On September 19, Union and Confederate forces met at Chickamauga Creek in Tennessee. After a brief period of fighting, Union forces retreated to Chattanooga, and the Confederacy maintained control of the battlefield.
September - October 1863: East Tennessee Campaign
October 1863: Reopening the Tennessee River
October 1863: Expedition to Hillsboro River
October - November 1863: Bristoe Campaign
November 1863: Averell's Raid on the Virginia & Tennessee Railroad
November 1863: Operations on the Memphis & Charleston Railroad
November 1863: Chattanooga-Ringgold Campaign
November - December 1863: Mine Run Campaign
November - December 1863: Longstreet's Knoxville Campaign
December 1863 - January 1864: Operations about Dandridge
January 1864: Operations in North Alabama
February 1864: Meridian and Yazoo River expeditions
February 1864: Demonstration on Dalton
February 1864: Demonstration on the Rapidan River
February 1864: Florida expedition
March 1864: Kilpatrick-Dahlgren raid
March - April 1864: Forrest's Expedition into west Tennessee and Kentucky
April - May 1864: Operations against Plymouth
May 1864: Grant's Wilderness campaign.
General Grant, promoted to commander of the Union armies, planned to fall upon Lee's forces in Virginia and annihilate them. They met in an inconclusive three-day battle known as the Wilderness. Lee inflicted greater casualties on the Union forces, but unlike Grant, he had no replacements.

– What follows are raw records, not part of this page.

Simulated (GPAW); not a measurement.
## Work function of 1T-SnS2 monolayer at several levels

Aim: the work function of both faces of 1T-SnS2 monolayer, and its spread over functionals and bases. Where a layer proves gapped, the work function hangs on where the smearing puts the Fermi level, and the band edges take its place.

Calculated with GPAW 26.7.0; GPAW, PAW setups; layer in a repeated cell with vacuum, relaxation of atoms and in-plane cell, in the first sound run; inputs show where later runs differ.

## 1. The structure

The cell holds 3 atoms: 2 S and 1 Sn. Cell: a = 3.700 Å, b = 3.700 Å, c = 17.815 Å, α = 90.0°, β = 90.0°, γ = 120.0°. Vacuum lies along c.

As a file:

May - June 1864: Grant's Overland campaign
May 1864: Crook-Averell raid on the Virginia & Tennessee Railroad
May 1864: Bermuda Hundred campaign
May - June 1864: Lynchburg campaign
May - September 1864: Atlanta campaign
June 1864 -- The Battle of Cold Harbor.
Grant again attacked Confederate forces at Cold Harbor, and lost over 7,000 men in twenty minutes. Although Lee suffered fewer casualties, his Army never recovered from Grant's continual attacks. Grant was haunted by his heavy losses and never forgave himself for ordering the last attack.
June 1864 -- The siege of Petersburg.
Grant hoped to take Petersburg, which is south of Richmond, and then attack the Confederate capital from the south. The attempt failed, resulting in a ten-month siege and the loss of thousands of lives on both sides.
June 1864: Morgan's Raid into Kentucky
June - August 1864: Forrest's Defense of Mississippi
June - August 1864: Early's Raid and Operations against the B&O Railroad
Richmond-Petersburg campaign [June-December 1864]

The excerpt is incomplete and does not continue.